The maker community could be a key force in developing strong local economies during fraught financial times, according to a new report.

The report, which was developed by the National League of Cities, the Urban Manufacturing Alliance, and Recast City, points to the role of “maker-entrepreneurs” — or “maker pros,” in our lingo — who sell handmade goods online, at brick-and-mortar locations, or at Maker Faires and pop-up markets. According to data from Etsy, a collaborator on the report, there have been Etsy shops operated out of 99.9% of counties in the United States. That deep market penetration, according to the guide, is already bringing billions of dollars to artisans and small-scale manufacturers in the world economy, and could be poised to become an even larger force with proper support.

“The healthiest city economies are diverse and inclusive of small, local businesses,” said Emily Robbins, an economic development associate at the National League of Cities and one of the authors of the report. “The maker economy is, in many cities, an untapped economic development powerhouse. This new report aims to help local elected officials understand how to ensure maker-businesses and small-scale manufacturers are represented in their city’s entrepreneurial ecosystems.”

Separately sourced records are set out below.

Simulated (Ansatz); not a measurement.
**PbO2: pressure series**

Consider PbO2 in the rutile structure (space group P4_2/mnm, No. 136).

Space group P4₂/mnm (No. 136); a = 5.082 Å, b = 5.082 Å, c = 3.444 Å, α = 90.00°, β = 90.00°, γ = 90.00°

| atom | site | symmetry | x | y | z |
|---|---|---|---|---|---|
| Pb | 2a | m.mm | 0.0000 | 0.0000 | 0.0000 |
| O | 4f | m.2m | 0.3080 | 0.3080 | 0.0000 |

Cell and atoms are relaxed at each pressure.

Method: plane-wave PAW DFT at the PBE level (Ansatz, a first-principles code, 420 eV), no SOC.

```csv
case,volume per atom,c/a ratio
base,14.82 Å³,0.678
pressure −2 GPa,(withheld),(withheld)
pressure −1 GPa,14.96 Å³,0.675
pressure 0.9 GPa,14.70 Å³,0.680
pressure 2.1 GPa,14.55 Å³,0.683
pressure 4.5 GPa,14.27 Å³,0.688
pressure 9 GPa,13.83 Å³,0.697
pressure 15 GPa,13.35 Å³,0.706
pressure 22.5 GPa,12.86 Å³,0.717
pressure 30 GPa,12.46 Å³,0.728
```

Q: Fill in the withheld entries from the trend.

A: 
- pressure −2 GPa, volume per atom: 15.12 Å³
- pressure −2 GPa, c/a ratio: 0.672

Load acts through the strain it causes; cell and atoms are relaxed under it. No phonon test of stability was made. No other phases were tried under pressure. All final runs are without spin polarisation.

Engagement by local government and organization can enable makers to grow their businesses. The report points to a pair of Birmingham food makers, Steel City Pops and Jawanda’s Sweet Potato Pies, which started as vendors at a local market and have both grown to obtain their own retail spaces. City administrators can also lead by example by procuring goods from local makers.

The report also points to the importance of local organizations that act as resource and branding hubs for maker pros, with case studies ranging from the West Coast’s Make it in LA and SFMade to Made in NYC and Cincinnati Made. These groups can serve as community builders for early stage entrepreneurs, but can also help connect with supply chains and financial resources.

“Makers and small-scale manufacturers offer so much to cities, from creative goods to employment opportunities to more inclusive access to entrepreneurship,” the report’s authors wrote. “Local leaders can play a big role in unlocking the potential of their city’s maker economy by creating a supportive business ecosystem, driving demand for local goods, advocating for policies that support makers and providing affordable manufacturing and retail space.”

A bonus to supporting the local maker economy, according to the report: in addition to strengthening local business, bolstering the maker pro community can increase inclusion in the innovation sector by bypassing traditional stumbling blocks like venture capital and pricey retail leases.